Jul 28, 2016 | By Benedict

Indian online jewelry startup Melorra, which raised $5 million in a successful seed round earlier this year, is using 3D printing to carry out individual orders in a cost-efficient manner. 60% of Melorra designs are now available for under Rs 30,000 ($450).

Melorra CEO and founder Saroja Yeramilli

With its ability to facilitate on-the-spot manufacturing of one-off items, 3D printing is today enabling startups of all kinds to get off the ground quickly and efficiently. Gone are the days of big outlays on large and potentially risky orders, with businesses now choosing to 3D print their products as and when they are needed. The jewelry market is no exception to this additive manufacturing craze, with many entrepreneurs launching 3D printed jewelry businesses and selling their products online to an enthusiastic audience of futuristic fashionistas. One of the most promising jewelry startups of the year is Melorra, an online shop launched by Bengaluru-based Saroja Yeramilli earlier this year, which has been using 3D printing to produce high-end wares for the modern Indian woman.

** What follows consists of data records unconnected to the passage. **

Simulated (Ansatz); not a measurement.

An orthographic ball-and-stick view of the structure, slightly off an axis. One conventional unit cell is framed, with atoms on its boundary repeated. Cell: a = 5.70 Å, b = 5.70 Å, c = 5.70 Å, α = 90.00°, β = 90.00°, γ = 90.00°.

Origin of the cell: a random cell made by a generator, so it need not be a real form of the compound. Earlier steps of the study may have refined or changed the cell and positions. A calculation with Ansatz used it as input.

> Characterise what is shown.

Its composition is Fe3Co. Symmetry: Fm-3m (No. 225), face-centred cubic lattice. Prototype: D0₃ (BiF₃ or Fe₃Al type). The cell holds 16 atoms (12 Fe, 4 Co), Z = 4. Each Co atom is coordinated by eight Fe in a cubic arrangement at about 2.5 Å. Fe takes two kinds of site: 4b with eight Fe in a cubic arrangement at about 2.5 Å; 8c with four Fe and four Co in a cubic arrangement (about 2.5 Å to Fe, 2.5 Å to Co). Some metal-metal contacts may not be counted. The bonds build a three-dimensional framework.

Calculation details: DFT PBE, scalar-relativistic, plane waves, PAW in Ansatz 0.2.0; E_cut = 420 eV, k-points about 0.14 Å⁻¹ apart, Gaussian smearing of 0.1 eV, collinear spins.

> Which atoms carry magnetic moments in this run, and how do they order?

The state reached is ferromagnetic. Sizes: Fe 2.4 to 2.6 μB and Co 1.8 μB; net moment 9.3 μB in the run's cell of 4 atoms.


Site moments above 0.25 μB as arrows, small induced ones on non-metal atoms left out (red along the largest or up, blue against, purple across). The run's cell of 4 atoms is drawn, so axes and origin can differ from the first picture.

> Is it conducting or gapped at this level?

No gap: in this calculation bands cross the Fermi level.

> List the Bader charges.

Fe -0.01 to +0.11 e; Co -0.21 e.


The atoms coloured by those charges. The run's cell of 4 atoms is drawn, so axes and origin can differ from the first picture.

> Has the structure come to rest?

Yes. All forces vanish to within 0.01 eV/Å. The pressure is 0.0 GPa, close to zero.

According to Yeramilli, Melorra was created to address what the CEO calls the “wardrobe mismatch” in India. Although the national market is estimated to be worth around $60 billion, the third-largest in the world, jewelry in India is primarily produced for special occasions like weddings. Because of this, Yeramilli spotted an opportunity to launch an everyday range of jewelry which women could wear with their work or leisure clothes. In short, the Melorra founder believes her business is way ahead of the curve in terms of contemporary trends: “We understand global fashion trends and each of our collections is inspired by those same trends,” Yeramilli told The Economic Times. “The industry has always designed jewelry in a silo without being in touch with the changing needs of Indian women.”

By using a 3D printer to create many of its designs, Melorra has been able to cut out large and unnecessary expenditures. It has also been able to offer customers customized designs, at no extra cost to the customer or the company. Combine this with the fact that Melorra operates online through a smartphone app, and it is clear that Yeramilli has created an enterprise that could prove to be  highly profitable. “With 3D printing, we do not have to worry about the number of orders,” the CEO said. “It gives us the power to cater to an individual order and at the same time be very cost efficient about it.”

Melorra's online storefront

By using a “no inventory” model, Melorra is able to cut down on storage space requirements, and can also launch new collections at a moment’s notice, without having to offload old and unwanted stock. This on-demand element of additive manufacturing has long been touted as an important reason for companies to adopt the burgeoning technology, but few have actually made the leap into purely additive terrain. According to Yeramilli, this can be a potentially costly error of judgment: “Keeping inventory creates concerns about liquidation and jewelers are therefore not able to make way for new collections," she cautioned.

It is this futuristic 3D printing business model which has encouraged investors to back the young jewelry company, with venture capital firm Lightbox Ventures stumping up $5 million in January to support the company’s goal of expanding its staff, building its brand, and enhancing its technology platform. “Jewellery largely has been traditional and the industry has not evolved with the evolving woman’s fashion in the country. Melorra is looking to change that,” said Siddharth Talwar, co-founder and partner at Lightbox Ventures, back in January. “The problem with offline brands is distribution and for online brands distribution is a headache; Melorra is trying to solve that problem with technology. Also offline brands have not been able to do something on low-price points.”

Melorra currently has in-house designers in India, the US, and the UK, with all production taking place in India. Over 60% of the company’s designs are available for less than Rs 30,000, which converts to roughly $450. Delivery can be expected within 10 days of an order.